Werner Herzog has never played by the rules. From the very start of this short film documenting his life, we are confronted with his enigmatic, off the wall view of the world. Having lost a bet with filmmaker Errol Morris, that he would never finish the film Gates of Heaven, he kept his promise to eat his own shoes. In this bizarre clip we are shown Herzog stewing his shoes in a large pan and subsequently eating them. It is just one example of many in the film that showcases Herzog's unique personality and is perhaps one of the reasons he is so revered by his cult following.

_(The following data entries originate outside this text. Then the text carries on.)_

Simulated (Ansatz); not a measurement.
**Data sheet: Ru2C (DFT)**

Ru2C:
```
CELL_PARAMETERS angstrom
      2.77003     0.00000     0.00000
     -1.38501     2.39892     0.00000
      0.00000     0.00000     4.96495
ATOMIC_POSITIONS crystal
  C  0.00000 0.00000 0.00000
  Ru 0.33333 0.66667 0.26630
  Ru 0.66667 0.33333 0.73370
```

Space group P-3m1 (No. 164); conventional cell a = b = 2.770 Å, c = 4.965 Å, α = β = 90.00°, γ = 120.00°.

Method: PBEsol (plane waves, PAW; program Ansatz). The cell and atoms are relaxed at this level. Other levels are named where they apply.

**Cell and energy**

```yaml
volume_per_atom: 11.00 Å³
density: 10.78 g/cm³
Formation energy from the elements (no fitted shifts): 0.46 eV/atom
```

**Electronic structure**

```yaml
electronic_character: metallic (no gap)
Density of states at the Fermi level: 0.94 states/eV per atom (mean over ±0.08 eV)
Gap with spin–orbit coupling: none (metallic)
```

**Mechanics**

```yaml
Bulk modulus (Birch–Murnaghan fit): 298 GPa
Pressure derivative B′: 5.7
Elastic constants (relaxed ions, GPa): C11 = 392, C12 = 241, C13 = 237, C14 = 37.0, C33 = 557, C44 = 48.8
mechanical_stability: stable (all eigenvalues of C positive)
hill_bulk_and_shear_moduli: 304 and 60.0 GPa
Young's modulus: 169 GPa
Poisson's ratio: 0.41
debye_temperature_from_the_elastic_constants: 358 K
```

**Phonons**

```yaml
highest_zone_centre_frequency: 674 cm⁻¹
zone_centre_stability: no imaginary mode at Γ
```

Given Herzog's inclination to veer to the unusual, it is surprising how linear the documentary is. We are taken on a brief but emotional look at his upbringing and a fairly chronological view of his filmography. If you're unfamiliar with Herzog, you may find it disappointing that the director, Thomas von Steinaecker, chose not to delve deeper into his personal life. Although one scene in particular really gives a sense of Herzog's struggles early on in his life. He recounts his mother telling him that they only had one loaf of bread for the week, and for each day a slice was cut from the loaf. In a heartfelt explanation Herzog breaks down, telling the interviewer that they rarely made it to the weekend before the bread was eaten. It's scenes like these that give a sense of his upbringing, it is a shame that this is one of a few that reveals the man behind the camera.
His work relationship with Klaus Kinski is featured prominently showing his importance to Herzog's work. The intense internal and external pressure generated by him as an actor was revered by the famous director during the marking of his films. The combination of the two unique energies, which at first complemented each other, became too much in the end and Kinski's deteriorating mental health meant they didn't work together again after Fitzcarraldo (1982). It is perhaps surprising that they were able to work together for as long as they did as some behind the scenes shots show a man on the edge, regularly hurling abuse at Herzog and at times coming close to violence. It is incredible the lengths at which Herzog goes to in order to film a scene. In Fitzcarraldo, we are shown how a huge steamboat is pulled by hand over a mountain by the crew of the film. It resulted in a fractious atmosphere on set with one person even dying during filming. Watching the documentary, it makes the viewer question how much of Herzog's admiration is from acting out of the mundane and pure shock value? It certainly plays a role, the extent of which is unclear.
At a running time of 90 minutes, it at times feels a little brief; with a director of Herzog's standing, it would be expected to be a more in-depth memoir on his life. Those who are already die-hard fans will no doubt enjoy running through each of his films and seeing the director give glimpses into his production methods. For those who are unfamiliar with his work it can be a difficult watch, with the documentary mainly covering in a very linear way, the films of the man. In better documentaries like Listen to Me Marlon (2015), a deep dive into Marlon Brando's life, it isn't necessary to have seen his films, yet it is a thoroughly enjoyable account of an extraordinary person's life. In Radical Dreamer, it falls short in getting to know the man behind the camera. What we're left with is a fairly interesting recount of his filmography but as a viewer Werner Herzog remains somewhat of an enigma.